Princeton Professor Cracks Human Consciousness


Image Source: The Witness Within.

Yesterday, Vice published an interview with Princeton neuroscientist Professor Michael Graziano, who has explained the evolutionary reason why and how we are aware of ourselves and the larger world. The report begins with reference to a way you can test your brain's limited capacity for understanding the world beyond itself; it is called the Pinocchio Illusion:
There’s a goofy neurological trick you can play on your brain that makes you feel like you have a super long nose. It’s called the Pinocchio Illusion and all you need to make it happen is a vibrator and a friend.
Here’s how it works. Person A closes her eyes and places the tip of her finger on her nose. Person B applies a buzzing vibrator to the tendon that connects the bicep to the inner side of the elbow of the arm that’s touching the nose. The vibration on the tendon stimulates the muscle fibers in such a way that tricks Person A’s brain into thinking that her arm is extending, but since Person A’s index finger tells her brain that it’s still connected to the tip of her nose, the brain does a quick and dirty calculation (in the absence of visual data) and concludes that her nose must be growing super long. It’s fucking crazy. Try it.
According to Princeton University neuroscientist Michael Graziano, this phenomenon is indicative of the key aspect of the human mind. Our brains create models of the world around us, including our bodies, in order to be attentive to the various signals we get from our senses. So in the Pinocchio Illusion, your brain creates a model of what your body looks like and the model falls apart due to the conflicting stimuli. Our brains might be exceptionally good at making models, but they’re never perfect replicas of what’s happening in the world, just fast and loose sketches to make sense of things.
There’s a funny consequence to our brains’ proficiency in model-making, Professor Michael Graziano argues in his book Consciousness and the Social Brain, which came out this month. That consequence is what we call consciousness, the ineffable ungraspable “I,” the magic sauce of Being that defines our essential humanness. From Descartes’s “Cogito ergo sum,” to Kant’s theory of a priori forms, to Taoist, nondualist Vedantic whatever, the origin of consciousness has been, you know, a real head-scratcher. And Professor Graziano’s theory proposes an exceptionally clear explanation of what’s going on in our domes’ pieces every day of our short little lives.

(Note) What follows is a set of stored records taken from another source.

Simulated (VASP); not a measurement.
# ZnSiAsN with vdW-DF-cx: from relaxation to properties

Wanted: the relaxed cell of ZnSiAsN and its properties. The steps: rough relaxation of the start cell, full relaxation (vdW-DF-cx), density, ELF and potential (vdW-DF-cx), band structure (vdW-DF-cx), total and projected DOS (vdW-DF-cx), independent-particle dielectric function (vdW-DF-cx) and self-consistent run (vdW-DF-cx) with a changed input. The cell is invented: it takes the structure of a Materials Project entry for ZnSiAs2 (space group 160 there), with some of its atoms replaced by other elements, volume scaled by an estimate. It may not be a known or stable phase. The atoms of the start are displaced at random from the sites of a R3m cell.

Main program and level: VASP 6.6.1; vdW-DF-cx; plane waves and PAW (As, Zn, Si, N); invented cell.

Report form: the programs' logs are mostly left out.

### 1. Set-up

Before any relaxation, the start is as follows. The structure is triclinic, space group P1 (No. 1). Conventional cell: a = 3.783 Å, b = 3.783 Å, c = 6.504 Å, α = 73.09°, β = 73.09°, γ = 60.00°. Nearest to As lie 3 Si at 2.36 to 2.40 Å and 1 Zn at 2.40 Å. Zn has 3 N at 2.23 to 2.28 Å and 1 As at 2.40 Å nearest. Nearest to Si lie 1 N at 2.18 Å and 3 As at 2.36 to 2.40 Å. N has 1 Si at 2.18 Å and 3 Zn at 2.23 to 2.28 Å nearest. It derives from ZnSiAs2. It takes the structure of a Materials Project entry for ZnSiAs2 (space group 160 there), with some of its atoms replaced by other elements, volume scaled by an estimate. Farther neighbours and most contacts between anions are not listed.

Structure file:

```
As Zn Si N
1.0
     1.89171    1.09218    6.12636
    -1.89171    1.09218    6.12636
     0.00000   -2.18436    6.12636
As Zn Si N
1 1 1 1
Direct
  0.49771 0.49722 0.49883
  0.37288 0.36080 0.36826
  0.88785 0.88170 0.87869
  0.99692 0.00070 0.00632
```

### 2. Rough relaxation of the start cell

So to the question: Are we ordained by our divine creator or are we just delusional lumps of carbon and guts? Professor Graziano concludes something closer to latter. But it’s not delusion that makes our brains aware. It’s a highly functional adaptive strategy. What we think of as sentience can be explained by what he calls the Attention Schema Theory, and I talked to him on the phone this week to understand what his theory of a neurological basis for our consciousness means today and what it could mean in the future.
VICE: Can you describe what exactly your investigation into consciousness is?
Professor Michael Graziano: Here’s a quick background. I can be conscious that I am me and I am human. Whatever that consciousness is, is an experience. What I am asking is what set of information is that consciousness. What does it mean to have an actual subjective experience of something?
What’s unique about your method of inquiry? This question sounds like something a lot of people have tried to figure out.
To start off, many scientists are asking the wrong question. They’re asking, “What does it mean to have the magical inner feeling?” You start with the assumption that there’s magic and then you start experimenting. The better question is how and for what adaptive advantage do brains attribute that property to themselves? And right away that puts it into the domain of information processing, something that can, in principle, be understood.
How is it that the cognitive machinery in our brains accesses internal data and arrives at a conclusion and can sometimes report, “I have experienced, I am aware of something.” Not just “that is blue,” but “I am aware that that is blue.”
OK, so how do brains do that?
Brains construct models, informational models of all kinds of things, in fact it’s one of the things brains do best, make models of the external world and models of things going on inside your body.
The theory at heart, the reason why brains attribute the property of awareness to itself, is because the brain is essentially constructing a model to monitor the fact that it is paying attention to that object. So attention is a physically real data-handling method and awareness is the brain’s cartoon sketch that’s used to keep track of what it’s doing. That it can use to keep track of what it’s doing.